Jon Bowermaster, whose just-completed documentary Dear Governor Cuomo will have its world premiere this Thursday, October 11 at the Woodstock Playhouse as one of the highlights of the 13th annual Woodstock Film Festival (WFF), is still not quite sure how he got to be a “fracktivist.” When he’s not at home in Stone Ridge, most of the time he’s sitting in a sea kayak collecting glorious footage of exotic waterbound places for his OCEANS 8 project, funded by the National Geographic Society. His work as a “professional adventurer,” writer and filmmaker has taken him to the Aleutians, Antarctica, the Dalmatian coast of Croatia, French Polynesia, Gabon, Tasmania and Vietnam, as well as further inland in the high plains of Argentina, Bolivia and Chile. Folks in the Hudson Valley may have caught one of his lectures and slideshows at local venues like Rock and Snow in New Paltz, if they haven’t seen him on the Discovery Channel.

All of Bowermaster’s expeditions involved documentation of threats to water-related natural resources, and now the specter of legalized hydraulic fracturing in New York State has inspired him to exercise his filmmaking skills a whole lot closer to home. “Last year the Woodstock Film Festival showed my film SoLa, which was about human impacts on Louisiana waterways,” he recounts. “While I was making that film, people down there were saying to me, ‘Don’t let this kind of thing happen to the water where you live.’” His heightened awareness of water issues brought him into contact with local and regional anti-fracking groups who have been getting organized over the past couple of years, and the fact that he happens to be Natalie Merchant’s Significant Other threw him together with New York State-based musicians and actors who had gotten involved with the movement.

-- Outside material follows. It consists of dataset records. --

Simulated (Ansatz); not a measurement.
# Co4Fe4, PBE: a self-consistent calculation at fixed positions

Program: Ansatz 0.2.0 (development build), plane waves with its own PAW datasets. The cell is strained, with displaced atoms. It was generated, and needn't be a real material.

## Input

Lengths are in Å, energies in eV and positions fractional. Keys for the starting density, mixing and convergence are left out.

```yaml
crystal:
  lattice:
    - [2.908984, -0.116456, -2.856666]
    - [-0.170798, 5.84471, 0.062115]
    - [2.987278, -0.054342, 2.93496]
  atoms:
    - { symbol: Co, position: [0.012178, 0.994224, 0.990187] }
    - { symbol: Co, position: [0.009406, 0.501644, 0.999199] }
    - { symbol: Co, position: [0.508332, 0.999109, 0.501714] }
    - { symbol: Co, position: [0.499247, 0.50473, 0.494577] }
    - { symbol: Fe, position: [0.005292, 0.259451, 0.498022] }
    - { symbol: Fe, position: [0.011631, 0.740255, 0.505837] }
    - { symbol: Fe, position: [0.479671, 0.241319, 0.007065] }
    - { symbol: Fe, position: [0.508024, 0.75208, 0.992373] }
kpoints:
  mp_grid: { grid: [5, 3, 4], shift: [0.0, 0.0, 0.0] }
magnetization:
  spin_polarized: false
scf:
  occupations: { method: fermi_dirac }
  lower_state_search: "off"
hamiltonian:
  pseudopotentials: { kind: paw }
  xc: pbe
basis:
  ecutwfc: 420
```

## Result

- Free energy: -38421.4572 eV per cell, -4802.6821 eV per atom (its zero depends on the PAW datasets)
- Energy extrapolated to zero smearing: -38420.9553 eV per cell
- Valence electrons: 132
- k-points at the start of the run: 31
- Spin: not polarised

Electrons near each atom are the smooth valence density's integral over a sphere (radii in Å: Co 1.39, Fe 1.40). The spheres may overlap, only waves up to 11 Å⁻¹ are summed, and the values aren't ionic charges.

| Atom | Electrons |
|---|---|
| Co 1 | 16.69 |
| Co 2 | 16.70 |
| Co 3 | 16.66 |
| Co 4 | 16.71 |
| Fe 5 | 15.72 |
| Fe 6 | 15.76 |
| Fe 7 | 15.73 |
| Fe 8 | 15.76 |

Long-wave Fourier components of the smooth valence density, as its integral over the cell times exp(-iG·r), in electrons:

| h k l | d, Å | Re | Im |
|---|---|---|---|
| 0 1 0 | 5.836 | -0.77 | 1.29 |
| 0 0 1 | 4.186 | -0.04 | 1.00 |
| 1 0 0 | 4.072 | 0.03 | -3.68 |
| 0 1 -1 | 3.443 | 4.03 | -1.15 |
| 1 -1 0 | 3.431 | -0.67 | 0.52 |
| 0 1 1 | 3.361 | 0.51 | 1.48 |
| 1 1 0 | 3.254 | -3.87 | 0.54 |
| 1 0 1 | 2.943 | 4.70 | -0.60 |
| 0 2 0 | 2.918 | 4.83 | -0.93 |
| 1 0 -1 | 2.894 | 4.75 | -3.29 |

Before he knew what hit him, Bowermaster was volunteering his services to write and direct a documentary on fracking whose centerpiece would be a concert and speakout held in Albany on May 15, 2012. Academy Award-winning documentarian Alex Gibney (Taxi to the Dark Side, Enron: The Smartest Guys in the Room, Client 9: The Rise and Fall of Eliot Spitzer) brought in a six-person crew to shoot the event. “Virtually everything was volunteer. No one was compensated,” Bowermaster relates. Evolving Media in Kingston did the editing gratis. “The goal is to get this out and get as many people as possible to see it. We’d be happy to show it for free. All the proceeds are going to New Yorkers against Fracking, which is an umbrella group for hundreds of local anti-fracking groups throughout the state.”

Whether because hydrofracking is on everyone’s mind these days or because the screening will be followed by a concert featuring Natalie Merchant and “special guests,” tickets to the WFF premiere sold out very early. “It’s the first film ever to open in the Woodstock Film Festival without them having seen it,” Bowermaster, who just put the finishing touches on Dear Governor Cuomo last Friday, says with a laugh. “The organization Food and Water Watch is eager to distribute it nationally and internationally.” Locally, screenings have already been scheduled for Time and Space Limited in Hudson on October 21 and the Rosendale Theatre on October 24.

Citing the 80,000 letters received by the Department of Environmental Conservation from citizens concerned about fracking during the recent public hearing process, Bowermaster says, “It’s the most debated, most contentious issue in modern New York State history – more than gay marriage.” He describes the tone of the film as “an invitation to the governor. We know he’s in a tight spot. He’s thinking of running for president in 2012 and doesn’t want to antagonize the energy industry. But we want him to become a New Yorker against fracking.”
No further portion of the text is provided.